I can understand, you improve with experiance and people and companies progress in time. I don't know how to say it. Bethesda should be proud on what they did with Oblivon, but from what I read, it seems Oblvion was a disapointment for Bethesda to make. It seems they were not happy with Oblivion for what they could do at the time. That would be like Bethesda saying Arean and Daggerfall is crap because they can do so much better now.
Again, when I see Todd talk, it seems inbetween the lines, he wasn't happy with Oblivion.
I actually can see why Oblivion was a disappointment for them from modding the game. Oblivion, while working fine and well on the surface had several engine and coding problems that drew away a lot of very talented modders. Since I'm a graphical part expert I'll list the graphic part things:
1. Skeleton - character skeleton was not even symmetrical and obviously made... strange, probably to compensate for some kind of engine problem. Which interfered with animation and to lesser degree modeling.
2. Transparency - there was no way to force layer order expect for something done in Maya that resembled Voodoo practices more than modeling, and was only partially successful on complex shapes. The other way to stop textures from flickering ended up with rough edges on textures - no matter what you did your model and textures never looked good when utilizing multi level transparency. Which is a killer for clothing and hair design.
3. There where "remnants" of animated hair found in the game files that obviously even Bethesda couldn't force to work, so they had to settle for the bulky hair.
4. Rigging on character models required some other form of Voodoo to show up in character creation screen correctly.

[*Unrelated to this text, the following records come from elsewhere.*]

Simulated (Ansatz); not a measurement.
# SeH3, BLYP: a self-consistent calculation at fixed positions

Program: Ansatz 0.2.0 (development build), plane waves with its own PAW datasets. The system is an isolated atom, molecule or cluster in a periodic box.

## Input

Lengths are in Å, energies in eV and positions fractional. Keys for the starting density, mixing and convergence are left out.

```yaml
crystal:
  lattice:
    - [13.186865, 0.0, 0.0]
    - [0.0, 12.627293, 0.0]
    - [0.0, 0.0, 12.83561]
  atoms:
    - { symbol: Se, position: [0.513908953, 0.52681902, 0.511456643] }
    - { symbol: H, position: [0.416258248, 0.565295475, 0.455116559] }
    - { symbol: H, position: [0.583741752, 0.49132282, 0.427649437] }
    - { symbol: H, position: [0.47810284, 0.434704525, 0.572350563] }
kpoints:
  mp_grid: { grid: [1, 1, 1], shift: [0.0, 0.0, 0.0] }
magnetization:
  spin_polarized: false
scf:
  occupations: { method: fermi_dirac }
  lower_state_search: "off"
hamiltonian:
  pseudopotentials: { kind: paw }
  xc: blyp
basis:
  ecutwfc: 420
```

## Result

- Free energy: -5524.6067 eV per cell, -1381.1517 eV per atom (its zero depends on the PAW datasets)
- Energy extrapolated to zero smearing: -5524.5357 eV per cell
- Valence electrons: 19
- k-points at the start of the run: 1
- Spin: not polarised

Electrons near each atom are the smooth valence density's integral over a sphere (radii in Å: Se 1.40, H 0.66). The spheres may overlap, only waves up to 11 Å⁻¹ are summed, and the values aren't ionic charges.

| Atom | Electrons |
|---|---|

And that is only form the graphical point of view - no matter what you did you banged your head in to some kind of limiter that felt like a mistake in programing or engine. Could draw anyone crazy. The obviously either had no time, or no tech to correct thous things, and just avoided them the best they could - by not rigging things on character (like hair) and making models that did not require transparency on more than one layer...
As I understand it similar issues where found in other parts as well - coding, scripting and so on.
I certainly hope that Skyrim woun't have as many mistakes - they had time to re wright any part of the engine that gave them trouble before, if they did it right than Skyrim will be a whole other story. But only if they did it right.